By Sarah Bennett

​Dreams of a Life does a beautiful job of trying to honor one woman's life, despite its nightmarish end. 

The film's interpretation of the state of Joyce's apartment at the time she was found.  

While I don’t automatically hate all scripted films that have narration or documentaries that have reenactments, I don’t usually like them, either. For every documentarian like Errol Morris, who takes drama and dramatization to a whole new level (The Thin Blue Line being the prime example), there’s some poor schmo whose recreated events make his film look like an episode of I Didn’t Know I Was Pregnant. But every now and then, Netflix gives you a tragic topic done right. There’s something especially haunting about the reenactments/dramatizations in the documentary Dreams of a Life, which is about a 38-year-old British woman who dies in her apartment, with the TV on, and isn’t discovered for three years, the TV still humming in the background.

The film doesn’t really try to answer why her power wasn’t shut off or eviction proceedings didn’t begin earlier, and because her body was in such an advanced state of decay when the police found it, the filmmakers can only speculate about how she might have died. What it does do is try to create a portrait of this woman, Joyce Vincent, through the friends who felt they knew her best, but realize they didn’t really know her at all (most were found through an ad placed in various newspapers, asking for anyone who knew Vincent to get in touch). Some of the people interviewed didn’t even realize she was dead.

​The ad filmmaker Carol Morley used to find information.

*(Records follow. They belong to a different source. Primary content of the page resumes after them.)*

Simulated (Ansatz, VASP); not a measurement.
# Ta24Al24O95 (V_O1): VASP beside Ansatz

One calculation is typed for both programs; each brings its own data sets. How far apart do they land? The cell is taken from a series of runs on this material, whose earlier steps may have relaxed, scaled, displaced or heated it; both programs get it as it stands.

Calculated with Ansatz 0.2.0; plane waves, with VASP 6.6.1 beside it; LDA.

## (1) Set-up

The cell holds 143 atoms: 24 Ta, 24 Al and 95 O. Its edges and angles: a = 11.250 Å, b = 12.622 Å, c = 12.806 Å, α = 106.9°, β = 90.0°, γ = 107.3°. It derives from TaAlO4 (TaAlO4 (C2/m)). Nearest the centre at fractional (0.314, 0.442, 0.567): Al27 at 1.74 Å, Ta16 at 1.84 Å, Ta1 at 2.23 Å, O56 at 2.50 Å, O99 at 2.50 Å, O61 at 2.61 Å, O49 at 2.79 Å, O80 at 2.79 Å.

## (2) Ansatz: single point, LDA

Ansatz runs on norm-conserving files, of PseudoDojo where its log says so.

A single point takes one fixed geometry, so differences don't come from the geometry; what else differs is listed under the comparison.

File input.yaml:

As her ex-boyfriends, -coworkers, and even relatives try to figure out what happened, and how it could happen, scenes of her life are imagined with actors, and it works, because “the real Joyce Vincent” doesn’t really seem to exist. She was both trusting and private, giving and closed off, outgoing and fundamentally isolated. By the end of the film, you might not feel sure of who Vincent really was, but you do feel a little better about her sad end, if only because, truly known or unknown by those interviewed, she was clearly loved.